What to watch for today

The Fed prepares to close the taps. The US Federal Reserve is convening today and tomorrow and will likely discuss the end of its asset-purchase program, or quantitative easing. New data from Germany (and Europe in general) may affect its decision; in July, the Fed said QE would end in October.

Sweden slices rates. Economists are expecting the country’s central back to cut the Swedish repo rate to 0.05%—a record low—from the current 0.25%. Sweden has had 16 months of deflation (paywall) during the past two years, and the krona hit a three-year low against the euro in July.
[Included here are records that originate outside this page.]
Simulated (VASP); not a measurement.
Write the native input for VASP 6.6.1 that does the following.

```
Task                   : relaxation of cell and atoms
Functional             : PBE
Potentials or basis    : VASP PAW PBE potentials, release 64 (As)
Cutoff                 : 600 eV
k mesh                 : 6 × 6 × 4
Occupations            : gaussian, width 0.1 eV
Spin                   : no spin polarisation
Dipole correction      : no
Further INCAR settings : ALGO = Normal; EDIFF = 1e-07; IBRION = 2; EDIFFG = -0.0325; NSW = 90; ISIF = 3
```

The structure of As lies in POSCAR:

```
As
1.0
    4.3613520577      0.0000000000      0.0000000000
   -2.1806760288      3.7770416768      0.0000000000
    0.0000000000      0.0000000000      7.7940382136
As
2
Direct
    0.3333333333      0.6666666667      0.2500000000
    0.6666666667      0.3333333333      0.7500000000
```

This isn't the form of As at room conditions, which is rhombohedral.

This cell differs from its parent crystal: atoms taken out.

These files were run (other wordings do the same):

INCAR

Air France jobs fly away. De Telegraaf reports (link in Dutch) that the directors of the Air France-KLM group will hold a meeting to discuss cost cuts. Earlier this month, the group said its full-year 2014 profit, due out Wednesday, could be down as much as half a billion euros due to two weeks of strikes.

Marvel delights its fans. Spider-Man, Captain America, Iron Man—the next film installments of these and several other popular franchises may be officially introduced at a “secret” event in Los Angeles. The Avengers is the third-highest grossing film ever made, so expect a lot of Hollywood buzz. Already rumored: Benedict Cumberbatch will play the lead in Dr Strange.

Earnings, earnings, and more earnings. Just a taste of the companies reporting today: Air China, AMC Entertainment, AU Optronics, Corning, Cummins, Electronic Arts, Facebook, Level 3 Communications, Marriott International, Novartis, Pfizer, Rogers, Starwood Hotels & Resorts Worldwide, and UBS.

While you were sleeping

Twitter met expectations—but still got no love. The microblogging service posted $361 million in sales, $10 million more than Wall Street predicted, and nailed earning-per-share of $0.01, but the stock was still down 10% in after-hours trading.

Another blow to German business confidence. The closely-watched Ifo Business Climate Index fell to 103.2 in October, a 22-month low. This was likely a reaction to the revised GDP figures issued two weeks ago.

ISIL got its hands on anti-aircraft rockets. And it may use them on commercial airliners or the jets being used by US-led coalition forces (paywall) according to German intelligence. Some of the missiles—captured from Syrian stocks—date back to the 1970s, while others are said to be modern.

Goldman Sachs stopped believing in oil. Another big Wall Street voice is forecasting long-term lower crude oil prices—as low as $75 per barrel in 2015. Joining Citi as a bear, Goldman Sachs says US shale oil will overpower anything OPEC can do to contain production.

The markets voted against Dilma Rousseff. Brazil’s currency and main stock index fell sharply on the incumbent’s re-election as president on Sunday, interpreting her narrow victory over the pro-business Aécio Neves as a sign that the country’s economic stagnation will continue.

Quartz obsession interlude

Brian Browdie on the US economy’s relationship with gas. “Prices at the pump have dropped 18 cents in the past two weeks, to an average of $3.08 per gallon, their lowest level in four years. That should stimulate the economy, if what’s past is precedent. Every cent the price of gas drops in a year adds $1.4 billion to the economy, according to estimates. But that could be changing…” Read more here.

Matters of debate

Being an expert hurts your creativity. Too much knowledge makes you closed-minded.

Google’s dominance in search is over. Time for Larry Page to find a new one-trick pony.

Let’s stop tackling opium in Afghanistan. Almost $8 billion has been wasted so far, with no results.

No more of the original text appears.